Grief Progression

A friend sat down beside me Sunday before church and told me that she misses me. I knew, and so did she, that I haven’t missed any Sunday services. She meant something else, so I explained that it feels to me as though a buffer of gauze exists between me and the world. It’s that buffer that she senses. On Sunday it was 15 months to the day since my partner died. This gauze buffer is the current state of grief for me. My friend seemed to think it might be two years or more, so we surprised each other.

People are still offering advice about how to deal with grief. Some people think I’m going too slow; others, that I’m trying to go too fast. In truth, I’m not doing either but just being here, day to day, doing my work, tending to the dogs, and thinking constantly of how to deal with the aging cat.

I seek advice on the latter from God and from my departed partner and somehow the needed answers come. I’m not certain from Whom/whom, only that the answer has come from the Spirit world. And that’s enough.

       

Keep Going

A wonderful little book entitled Really Important Stuff My Dog Has Taught Me, by Cynthia L. Copeland, was among the last gifts I had given to my partner before her passing. The book is full of great photography featuring dogs, along with stories and bits of wisdom.

In reading through the book on Christmas Day, I came to this piece of instruction for life: “Keep going until you find your way home.” The story with the adage is about Mason, a terrier who found his way home despite two broken legs after a tornado hit his family’s home and carried him away.

Maybe getting carried off by a tornado isn’t so much different from finding yourself in grief or sudden loss. Like Mason, I am trying to find my way home. I mentioned to my spiritual director recently that one experience I’m having in dealing with the loss of my partner is I don’t know quite where I belong now. She pointed out that after many years of being a caregiver, I may be unsure who I am now that I no longer have the person I’d been caring for.

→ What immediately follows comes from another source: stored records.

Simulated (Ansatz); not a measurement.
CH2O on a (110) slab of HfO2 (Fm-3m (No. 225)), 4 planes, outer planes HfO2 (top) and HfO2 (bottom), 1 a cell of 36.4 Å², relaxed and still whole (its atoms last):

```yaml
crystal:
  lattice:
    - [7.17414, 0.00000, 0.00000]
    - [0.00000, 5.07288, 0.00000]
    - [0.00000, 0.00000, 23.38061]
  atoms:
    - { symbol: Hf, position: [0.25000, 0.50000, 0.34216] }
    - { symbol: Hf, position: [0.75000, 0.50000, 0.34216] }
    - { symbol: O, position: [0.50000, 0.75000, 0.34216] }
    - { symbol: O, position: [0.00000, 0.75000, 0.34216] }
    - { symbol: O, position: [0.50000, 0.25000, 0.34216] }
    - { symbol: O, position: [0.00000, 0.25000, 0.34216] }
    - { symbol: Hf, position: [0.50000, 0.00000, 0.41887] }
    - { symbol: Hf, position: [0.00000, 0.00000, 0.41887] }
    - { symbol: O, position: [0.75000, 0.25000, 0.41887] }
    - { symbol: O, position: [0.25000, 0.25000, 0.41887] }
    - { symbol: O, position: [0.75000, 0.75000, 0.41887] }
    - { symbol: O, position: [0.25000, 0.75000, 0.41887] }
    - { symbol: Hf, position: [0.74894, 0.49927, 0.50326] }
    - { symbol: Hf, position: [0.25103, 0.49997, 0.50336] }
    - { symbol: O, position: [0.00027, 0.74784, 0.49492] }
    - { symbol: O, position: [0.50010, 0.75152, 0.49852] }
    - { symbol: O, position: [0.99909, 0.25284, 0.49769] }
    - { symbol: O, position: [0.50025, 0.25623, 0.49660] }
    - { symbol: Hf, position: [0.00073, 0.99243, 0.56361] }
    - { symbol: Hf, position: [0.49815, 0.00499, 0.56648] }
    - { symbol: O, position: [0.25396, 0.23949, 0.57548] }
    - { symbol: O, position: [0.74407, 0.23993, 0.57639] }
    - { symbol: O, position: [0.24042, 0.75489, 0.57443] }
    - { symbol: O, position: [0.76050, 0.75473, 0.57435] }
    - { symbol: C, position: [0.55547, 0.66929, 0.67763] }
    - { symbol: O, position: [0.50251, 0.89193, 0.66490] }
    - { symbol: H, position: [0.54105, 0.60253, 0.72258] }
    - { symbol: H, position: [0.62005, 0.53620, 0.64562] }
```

So my efforts to deal with grief are about trying to find my way home. I think Mason’s guidance is worth following: just keep going. And have faith that the right paths will open to lead where I need to go.

       

Ultimate Optimism

Can it be that the entire month of July slipped by without a post—actually six weeks? My life has been complicated by the loss of a very beloved pet, my Pomeranian Hillary, on July 1, and I have been coping (barely, apparently) ever since. The fact that she died unexpectedly while I was holding her on my lap only added to the shock and sadness. On top of that, and certainly related, my partner has had a painful case of shingles that came on right after Hillary died and continues even now. So, my household has been a learning ground here lately!

In this context, I came across this quote from theologian Reinhold Niebuhr: “An adequate religion is always an ultimate optimism which has entertained all the facts which lead to pessimism.”

Typical of Niebuhr, there is a lot to chew on here. First, how often do we see “adequate” and “religion” juxtaposed! At the least, it forces me to consider whether my own religion is merely “adequate.” I don’t want to believe that I have a just-get-by religion that scarcely serves me when I’m against the wall. In some senses, I have been against the wall for the past six weeks, and I can report that my religion has been more than adequate.

But it is really the rest of the quote that most draws me. The thought is that in order to be adequate to its purpose, any belief system calling itself a religion must have considered every fact, every avenue that leads ordinary minds to pessimism, and instead it must lead the believer ultimately to optimism.

That’s a religion I will follow with my whole heart all the days of my life.